Chapter 5: Replication

FMFrank Mendez·
Chapter 5: Replication

Just copy the data to another server.

Why Copying Data Is Harder Than It Sounds

At first glance, replication feels obvious:

“Just copy the data to another server.”

Done, right?

Not even close.

Because the moment you replicate data, you introduce:

  • Inconsistency

  • Latency

  • Failures

  • And a whole new category of bugs that only show up at 3AM

Welcome to distributed systems.


Why Replication Exists

We replicate data for three main reasons:

1. Reliability

If one machine dies, your system shouldn’t.


2. Scalability

More replicas = more machines to handle reads


3. Latency

Put data closer to users (geo-replication)


Simple goals.
Complicated consequences.


The Core Problem: Keeping Data in Sync

Once you have multiple copies of data:

How do you make sure they all agree?

Short answer:
You don’t always.

And that’s where replication strategies come in.


Leader-Follower Replication (Primary-Replica)

The most common model.

How it works:

  1. One node = leader (handles writes)

  2. Other nodes = followers (replicate data)

  3. Writes go to leader → propagated to followers


Sounds clean… until:

  • Followers lag behind

  • Network fails

  • Leader crashes


Two Modes of Replication


Synchronous Replication

  • Leader waits for followers to confirm writes

✔ Strong consistency
❌ Slower writes
❌ Risk of blocking


Asynchronous Replication

  • Leader doesn’t wait

✔ Fast writes
❌ Risk of data loss
❌ Replicas may be stale


👉 Most systems use asynchronous replication.

Because speed wins… until it doesn’t.


The “Read After Write” Problem

Classic bug.

You:

  1. Write data to leader

  2. Immediately read from follower

Result:
👉 Data is missing


This is called eventual consistency

The system will eventually become consistent…
just not when you need it.


Fixes:

  • Read from leader after write

  • Track user session → route to leader

  • Use “read-your-writes” consistency


Replication Lag: The Silent Killer

Followers are always behind the leader (even if by milliseconds).

That delay can cause:

  • Missing data

  • Outdated views

  • Confusing user behavior


Real-world example:

You post something → refresh → it’s gone.

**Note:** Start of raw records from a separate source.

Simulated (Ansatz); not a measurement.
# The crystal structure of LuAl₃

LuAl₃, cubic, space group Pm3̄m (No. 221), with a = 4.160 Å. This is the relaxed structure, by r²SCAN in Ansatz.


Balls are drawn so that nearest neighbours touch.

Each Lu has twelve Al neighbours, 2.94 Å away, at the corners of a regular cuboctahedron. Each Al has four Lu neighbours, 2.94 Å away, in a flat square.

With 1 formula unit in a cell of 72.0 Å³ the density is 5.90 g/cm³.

Not deleted. Just… not replicated yet.


Handling Node Failures

Machines fail. Always.

So what happens when the leader dies?


Failover

System promotes a follower to become the new leader.


Sounds easy… but:

  • Which follower is most up-to-date?

  • What if two nodes think they’re leader?

  • What about lost writes?


👉 This is where systems get complicated fast.


Split Brain (The Nightmare Scenario)

Network partitions happen.

Now:

  • Node A thinks it’s leader

  • Node B thinks it’s leader

Both accept writes.

💥 Data conflict chaos.


Fixing this requires:

  • Consensus algorithms

  • Leader election protocols

(That’s Chapter 9 territory—brace yourself.)


Multi-Leader Replication (Write Anywhere)

Instead of one leader:

👉 Multiple nodes accept writes


Useful for:

  • Multi-region systems

  • Offline-first apps

  • Collaboration tools


But here’s the cost:

❌ Conflicts are inevitable
❌ You must resolve them


Example:

Two users edit the same record in different regions.

Now what?

  • Last write wins?

  • Merge changes?

  • Ask the user?


👉 There is no perfect answer. Only trade-offs.


Leaderless Replication (Dynamo-Style)

No leader. No hierarchy.

Every node can accept reads/writes.


How it works:

  • Write sent to multiple nodes

  • Read collects responses

  • System reconciles differences


Concepts you’ll meet:

  • Quorum reads/writes

  • Read repair

  • Anti-entropy


Pros:

✔ High availability
✔ Fault tolerant


Cons:

❌ Complex conflict handling
❌ Eventual consistency everywhere


Used by:

  • DynamoDB

  • Cassandra

  • Riak


Eventual Consistency: The Reality Check

Let’s be honest:

Strong consistency is expensive.

So many systems settle for:

👉 Eventual consistency


Meaning:

  • Data may be temporarily inconsistent

  • But will converge over time


The trade-off triangle:

You can’t have all three:

  • Consistency

  • Availability

  • Partition tolerance

(Yes, the famous CAP theorem lurking in the background.)


Practical Patterns That Actually Work


1. Accept Staleness Where It’s Okay

  • Social feeds → fine

  • Banking → absolutely not


2. Use Leader-Based for Simplicity

Start here unless you have a reason not to.


3. Monitor Replication Lag

If you don’t measure it, you will regret it.


4. Design for Failure

Assume:

  • Nodes will crash

  • Networks will fail

  • Data will diverge


5. Conflict Resolution Is Your Problem

No database magically solves it.

You decide:

  • Merge logic

  • Conflict rules

  • User experience


The Big Idea

Chapter 5 is basically saying:

Replication is easy to start… and hard to get right.

Because once data is duplicated:

  • You lose a single source of truth

  • You gain distributed complexity


Final Thoughts

Replication is where systems stop being simple.

It forces you to think about:

  • Time

  • Failure

  • Consistency

And once you go distributed…

There’s no going back.